C++

Most Useful C++ Vector Member Functions

C++ vector member functions can be put under the following categories: construction, capacity, iterators, element access, and modifiers. Each of these categories has many functions. All these functions are not used in many applications. This article explains the most useful of these functions. With the exception of the modifiers category, not more than three functions for each category are explained in this article. The modifiers category can be broken down into more sub categories. In each of these sub categories, not more than three functions will be explained. If more than three functions are to be explained for a given category, then they will be taught by way of illustration.

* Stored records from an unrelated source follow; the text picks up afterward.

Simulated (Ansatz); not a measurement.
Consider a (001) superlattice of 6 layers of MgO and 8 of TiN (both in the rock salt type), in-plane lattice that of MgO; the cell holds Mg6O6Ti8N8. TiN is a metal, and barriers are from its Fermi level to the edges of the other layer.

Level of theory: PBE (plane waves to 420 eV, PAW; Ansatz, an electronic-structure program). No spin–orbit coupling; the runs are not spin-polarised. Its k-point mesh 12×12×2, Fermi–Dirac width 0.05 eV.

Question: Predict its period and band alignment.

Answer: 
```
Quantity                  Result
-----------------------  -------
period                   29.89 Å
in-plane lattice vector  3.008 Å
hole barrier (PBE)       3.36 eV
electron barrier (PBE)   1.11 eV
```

A program to use C++ vector should begin with,

    #include <iostream>

    #include <vector>

Article Content

Construction/Destruction

The following code segments show different ways of creating the same vector:

    vector <float> vtr;

        vtr.push_back(5.5);

        vtr.push_back(6.6);

        vtr.push_back(7.7);

        vtr.push_back(8.8);

        vtr.push_back(9.9);

    vector <float> vtr(3);    //with initial number of elements

        vtr[0] = 5.5;

        vtr[1] = 6.6;

        vtr[2] = 7.7;

    vector <float> vtr(5, 0.0);    //No. Elements:5; each value:0.0

    vector <float> vtr{5.5, 6.6, 7.7, 8.8, 9.9};    //initializing

    vector <float> vtr = {5.5, 6.6, 7.7, 8.8, 9.9};    //constructing and copying

    vector <float> vtr;

    vtr = {5.5, 6.6, 7.7, 8.8, 9.9};

    vector <float> vtr1{5.5, 6.6, 7.7, 8.8, 9.9};

    vector <float> vtr2(vtr1);

    const vector <float> vtr = {5.5, 6.6, 7.7, 8.8, 9.9};

A const vector is a vector whose elements cannot be changed. The values are read-only.

Destruction

To destroy a vector, just let it go out of scope.

Capacity

size() const noexcept

The number of elements in a vector is returned by this member function. With the following code segment, the output is 5:

    vector <float> vtr = {5.5, 6.6, 7.7, 8.8, 9.9};


    float sz = vtr.size();


    cout << sz << '\n';


empty() const noexcept

This method returns true (1) if the vector has no element and false (0) if the vector has at least one element. With the following code, the output is 1 (for true):

    vector <float> vtr = {};

    bool bl = vtr.empty();

    cout << bl << '\n';

Iterator and Vector Access

An iterator is an elaborated pointer. When the vector, vtr has been created, vtr.begin() would return an iterator, pointing to the first element of the list. It can then be incremented to access the elements after the first, accordingly.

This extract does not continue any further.